Streaming
Stream events from running workflows in Python
Stream vs Routing Events
Routing events flow between steps inside a workflow. Stream events are published outward for external consumers — they do not affect step routing.
Publishing Stream Events
Define a custom event by subclassing Event, then use ctx.write_event_to_stream() inside any step to push it to the external stream:
class ProgressEvent(Event):
step: int
message: str
@step
async def process(ctx: Context, ev: Event):
for i in range(3):
ctx.write_event_to_stream(ProgressEvent(step=i, message=f"Processing step {i}"))
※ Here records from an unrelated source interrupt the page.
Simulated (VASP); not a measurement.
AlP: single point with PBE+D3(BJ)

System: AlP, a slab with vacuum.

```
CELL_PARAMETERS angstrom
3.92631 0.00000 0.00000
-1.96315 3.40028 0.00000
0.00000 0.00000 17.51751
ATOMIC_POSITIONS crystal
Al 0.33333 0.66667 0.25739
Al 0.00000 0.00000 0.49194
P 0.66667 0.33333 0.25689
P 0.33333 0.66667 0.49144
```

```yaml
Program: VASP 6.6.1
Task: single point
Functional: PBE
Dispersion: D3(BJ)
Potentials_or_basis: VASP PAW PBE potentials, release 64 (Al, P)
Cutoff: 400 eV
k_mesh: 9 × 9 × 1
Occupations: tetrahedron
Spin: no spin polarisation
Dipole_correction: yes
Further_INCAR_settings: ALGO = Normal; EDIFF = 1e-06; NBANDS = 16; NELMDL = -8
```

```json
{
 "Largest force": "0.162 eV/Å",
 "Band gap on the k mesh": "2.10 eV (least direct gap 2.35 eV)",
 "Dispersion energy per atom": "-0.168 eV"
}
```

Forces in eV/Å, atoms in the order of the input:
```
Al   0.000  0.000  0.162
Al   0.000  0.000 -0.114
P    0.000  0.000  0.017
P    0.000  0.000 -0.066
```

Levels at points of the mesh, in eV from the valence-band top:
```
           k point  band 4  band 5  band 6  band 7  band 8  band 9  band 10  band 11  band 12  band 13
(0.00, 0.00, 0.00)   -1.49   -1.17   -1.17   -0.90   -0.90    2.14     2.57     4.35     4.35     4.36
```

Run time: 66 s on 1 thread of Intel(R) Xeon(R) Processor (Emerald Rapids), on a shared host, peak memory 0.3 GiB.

return StopEvent(result={"done": True})
ctx.write_event_to_stream() is synchronous — do not await it.
Consuming Stream Events
After starting a workflow, iterate over handler.stream_events() to receive stream events as they arrive:
handler = await wf.run()
async for event in handler.stream_events():
print(f"[{event.event_type}] step={event.step}")
result = await handler.result()
handler.stream_events() returns an async iterator. It completes once the workflow finishes and all buffered events have been yielded.
Streaming Local Inference
The local-inference providers (MistralRsProvider, LlamaCppProvider) stream tokens incrementally through a callback. Each call to provider.stream(messages, on_chunk, options) resolves once the model has finished generating; the callback is invoked once per chunk in between.
from blazen import ChatMessage, MistralRsOptions, MistralRsProvider
provider = MistralRsProvider(options=MistralRsOptions("mistralai/Mistral-7B-Instruct-v0.3"))
def on_chunk(chunk: dict) -> None:
if delta := chunk.get("delta"):
print(delta, end="", flush=True)
if reason := chunk.get("finish_reason"):
print(f"\n[finish: {reason}]")
await provider.stream([ChatMessage.user("Tell me a joke")], on_chunk)
The chunk dict mirrors the typed InferenceChunk class registered in blazen: it carries delta (incremental text), reasoning_delta (incremental reasoning content for thinking models), tool_calls (any tool calls completed in this chunk), and finish_reason (set on the final chunk only).
llama.cpp Backend
LlamaCppProvider.stream() follows the same callback pattern. Chunks mirror the typed LlamaCppInferenceChunk, which exposes delta and finish_reason (no reasoning split, no native tool calls):
from blazen import ChatMessage, LlamaCppOptions, LlamaCppProvider
provider = LlamaCppProvider(
options=LlamaCppOptions(model_path="/models/llama-3.2-1b-q4_k_m.gguf")
)
def on_chunk(chunk: dict) -> None:
if delta := chunk.get("delta"):
print(delta, end="", flush=True)
await provider.stream([ChatMessage.user("Hello!")], on_chunk)
Typed Async Iterators
Alongside the callback API, blazen exposes typed async iterators — InferenceChunkStream (mistral.rs) and LlamaCppInferenceChunkStream (llama.cpp) — that yield InferenceChunk / LlamaCppInferenceChunk instances directly. They implement __aiter__ / __anext__ so they consume cleanly in an async for loop:
async for chunk in stream: # InferenceChunkStream or LlamaCppInferenceChunkStream
if chunk.delta:
print(chunk.delta, end="", flush=True)
if chunk.finish_reason:
break
Iteration terminates with StopAsyncIteration once the underlying engine stream is exhausted.
Use InferenceChunkStream for mistral.rs models and LlamaCppInferenceChunkStream for llama.cpp; the per-chunk fields differ (see InferenceChunk vs LlamaCppInferenceChunk above), but the iteration shape is identical.